4. Transfer to reserves

Our Company has transferred amount of Rs. 22.03 lakhs to Special Reserve as required by section 45-IC of the RBI Act, 1934.

5. Dividend

In view of current and expected foreseeable growth opportunities, the Board intends to retain the financial resources of the Company and therefore, finds it prudent not to propose any dividend for the year under reporting.

6. Extract of Annual Return

Pursuant to the provisions of Section 92 of the Companies Act, 2013 read with the rules made there under and with subject to amendment as issued by the Ministry of Corporate Affairs in The Companies (Amendment) Act, 2017 as published in the Official Gazette dated 03.01.2018, stating the omission of Form MGT-9 and placing of Annual Return in Form MGT-7 on the website of the Company. Accordingly, the Form MGT-7 is updated on the website of the Company http://dynamicwealthservices.co.in/.

7. Share Capital

There was no change in the paid share capital of the Company during the year ended on 31st March 2024.

8. Employees Stock Option Plan (ESOP)

The Company did not issue any employee stock options/ equity shares during the financial year under review, under the Employee Stock Option Scheme.

9. Deposits

During the year under review, your Company has not taken any public deposits.

10. Particulars of Loan, Guarantee and Investments

Loans, Guarantees and Investments u/s 186 of the Companies Act, 2013 form part of the notes to the financial statements provided in this Annual Report.

11. Related Party Transactions

The Company has adopted a Related Party Transactions Policy. The policy, as approved by the Board, is uploaded on the Company''s website at the web link: http://dynamicwealthservices.co.in/. Form AOC-2 is marked as Annexure to the Board Report. Details of the transactions with Related Parties are provided in the accompanying financial statements.
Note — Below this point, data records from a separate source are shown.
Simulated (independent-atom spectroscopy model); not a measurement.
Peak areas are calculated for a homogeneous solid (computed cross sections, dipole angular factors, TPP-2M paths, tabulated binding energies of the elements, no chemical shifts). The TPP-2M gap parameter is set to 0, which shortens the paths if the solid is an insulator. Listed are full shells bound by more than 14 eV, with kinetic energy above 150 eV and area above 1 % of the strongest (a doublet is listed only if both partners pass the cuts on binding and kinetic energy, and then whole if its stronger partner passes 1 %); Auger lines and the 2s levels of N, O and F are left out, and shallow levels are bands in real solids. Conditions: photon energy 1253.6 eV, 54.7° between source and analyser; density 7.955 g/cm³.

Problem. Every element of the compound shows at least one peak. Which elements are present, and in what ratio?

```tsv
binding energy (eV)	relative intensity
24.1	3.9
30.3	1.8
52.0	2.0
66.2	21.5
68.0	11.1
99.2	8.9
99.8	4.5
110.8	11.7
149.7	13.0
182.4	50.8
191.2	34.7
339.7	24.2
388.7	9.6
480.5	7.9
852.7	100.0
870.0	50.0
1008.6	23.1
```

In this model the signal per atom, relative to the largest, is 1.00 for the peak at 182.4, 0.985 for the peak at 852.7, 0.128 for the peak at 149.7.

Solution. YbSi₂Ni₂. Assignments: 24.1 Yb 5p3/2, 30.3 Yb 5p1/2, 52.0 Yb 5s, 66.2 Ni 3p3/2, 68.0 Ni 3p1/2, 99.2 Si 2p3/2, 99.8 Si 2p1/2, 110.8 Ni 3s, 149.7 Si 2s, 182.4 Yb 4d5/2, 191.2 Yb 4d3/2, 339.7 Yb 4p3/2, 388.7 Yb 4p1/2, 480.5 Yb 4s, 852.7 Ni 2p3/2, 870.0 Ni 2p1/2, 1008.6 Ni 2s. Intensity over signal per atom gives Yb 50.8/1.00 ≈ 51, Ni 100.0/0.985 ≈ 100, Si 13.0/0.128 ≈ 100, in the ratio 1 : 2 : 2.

12. Risk Management Policy

The Company has adopted a Risk Management Policy in accordance with the provisions of the Act and the Listing Regulations. It establishes various levels of accountability and overview within the Company, while vesting identified managers with responsibility for each significant risk.

The Company has laid down the procedures to inform the Audit Committee as well as the Board of Directors about risk assessment and management procedures and status.

The risk management process consists of risk identification and assessment, risk measurement, mitigation, monitoring and risk reporting.

13. Board of Directors

Presently, the Board of Directors of the Company comprises Mr. Kailash Chandra Agarwal, Chairman & Managing Director, Mr. Rajesh Gupta (Director) Mr. Sushil Kumar, Mrs. Anita Mittal, Mr. Sujoy Chakraborty as Independent Directors.

14. Appointment of Directors and Key Managerial Personnel

All the Independent Directors have given declarations that they meet the criteria of independence as laid down under Section 149 (6) of the Companies Act, 2013 and the provisions of the Listing Regulations. In the opinion of the Board, they fulfil the conditions of independence as specified in the Act and the Rules made there under and are independent of the management.

In accordance with the provisions of the Act, Mr. Kailash Chandra Agarwal (DIN: 08650459), retire by rotationat the Annual General Meeting of the Company and being eligible, offer himself, for reappointment. The Board of Directors recommends his re-appointment.

The information of Directors seeking appointment/reappointment as required pursuant to Regulation 36(3) of SEBI Listing Regulations is provided in the notice of the 30th Annual General Meeting of the Company.

During the FY 2023-24, Ms. Manisha Saini has resigned from the position of Chief Financial Officer of the Company w.e.f., 17th January 2024.

During the FY 2023-24, Mr. Sachin Malik has been appointed as the Chief Financial Officer of the Company w.e.f., 08th February, 2024.

Ms. Manisha Saini the Chief Financial Officer of the Company has tendered her resignation w.e.f. 17th January 2024. In her place Board has appointed Mr. Sachin Malik as the Chief Financial Officer of the Company w.e.f. 08th February, 2024.

Ms. Sakshi Gaur, Company Secretary and Compliance officer of the Company has tendered her resignation w.e.f. 10th June 2023. Thereafter, Ms. Tanvi Sahu has been appointed as the Company Secretary and Compliance officer of the Company w.e.f. 01st August, 2023 and she resigned from her position as Company Secretary and Compliance officer w.e.f. 14th September, 2023 and after that Ms Neeti Mahansaria was appointed as the Company Secretary and Compliance officer w.e.f 9th November,2023.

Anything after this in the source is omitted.